How Morro Bay went from a national disaster to a sustainable success story
Morro Bay leaders banded together to revive their fishing heritage, create stable jobs, improve the health of our oceans and provide fresh seafood for consumers.
By Michael Bell, Ocean Program Director for The Nature Conservancy, CA
For decades, Morro Bay, CA was a vibrant and thriving fishing town, but in 2000, due to a combination of top down management decisions and overfishing, the west coast groundfish fishery was declared a national disaster by the U.S. Secretary of Commerce. This was Morro Bay’s most productive fishery and the collapse brought serious economic impacts to the community. With fewer fish caught and brought to the docks, local port businesses and processors were forced to close, putting the working waterfront and fishing heritage of Morro Bay at risk.

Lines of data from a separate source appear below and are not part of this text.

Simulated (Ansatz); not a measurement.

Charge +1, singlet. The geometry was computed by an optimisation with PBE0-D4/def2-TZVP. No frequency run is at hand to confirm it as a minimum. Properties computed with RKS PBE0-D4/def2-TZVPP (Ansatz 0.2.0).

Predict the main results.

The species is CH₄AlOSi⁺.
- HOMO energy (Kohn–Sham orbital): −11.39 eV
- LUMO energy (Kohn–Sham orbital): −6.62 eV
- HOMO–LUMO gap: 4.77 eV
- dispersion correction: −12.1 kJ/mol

By 2005 the fishery was still in decline, and fishery managers announced they would seek a new set of closures to protect fish habitat. This is when an unlikely partnership formed between The Nature Conservancy and Morro Bay fishermen. The Conservancy made a deal with local fishermen to buy fishing permits and boats from willing sellers in exchange for their participation in designing the best set of closures to protect fish habitat and help rebuild the collapsed groundfish fishery. This first engagement resulted in a new model of collaboration between old adversaries – fishermen and conservationists – and both sides saw the opportunity to continue to work together to find new ways to fish that benefitted fishermen’s bottom lines while protecting sensitive species.
This partnership brought fishermen and scientists together to promote the use of new technologies and tools to map where and when to fish to avoid sensitive species (considered bycatch) and protect ocean habitat. Fishermen used iPads to share their catch data – normally considered secrets of their trade – with one another and scientists and use that data to make fast and nimble decisions about where fishing should and should not occur and what type of gear to use. Through this partnership, the fishermen were able to lower their bycatch rate by 65% and increase their catch of target species by 40% compared to the rest of the fleet.
© Dwyane Oberhoff. Dover Sole, a groundfish species, unloaded on the docks of Morro Bay.
Now, the fishing rights that The Conservancy bought in Morro Bay nearly a decade ago are being transferred back to the community to secure permanent local access to fishing and greater economic viability for the port. The Morro Bay Community Quota Fund has taken over ownership of these rights, worth approximately $2 million, and will lease the rights to local fishermen who commit to meeting its goals of an economically stable and environmentally sustainable fishery. The Fund will be overseen by a board of directors with representatives from the fishing industry, community leaders and independent scientists that are committed to ensuring that the conservation gains achieved continue under the management of the Fund.
This transfer to the Morro Bay Community Quota Fund marks a major milestone in a project helping to rebuild the local groundfish fishery from the time it collapsed 14 years ago. Through our engagement in this fishery we’ve learned that the most effective way to protect our oceans – and the jobs and fresh seafood that come with that – is to empower local fishing communities, who have the most at stake, to lead the charge.
What started off as a pilot in Morro Bay is now a model for successful fishery reform. The development of community quota funds – and other forms of community fishery management – is a new and positive trend in U.S. fisheries. Several fishing ports along the West Coast, such as Monterey and Fort Bragg, are following Morro Bay’s lead and building their own quota funds.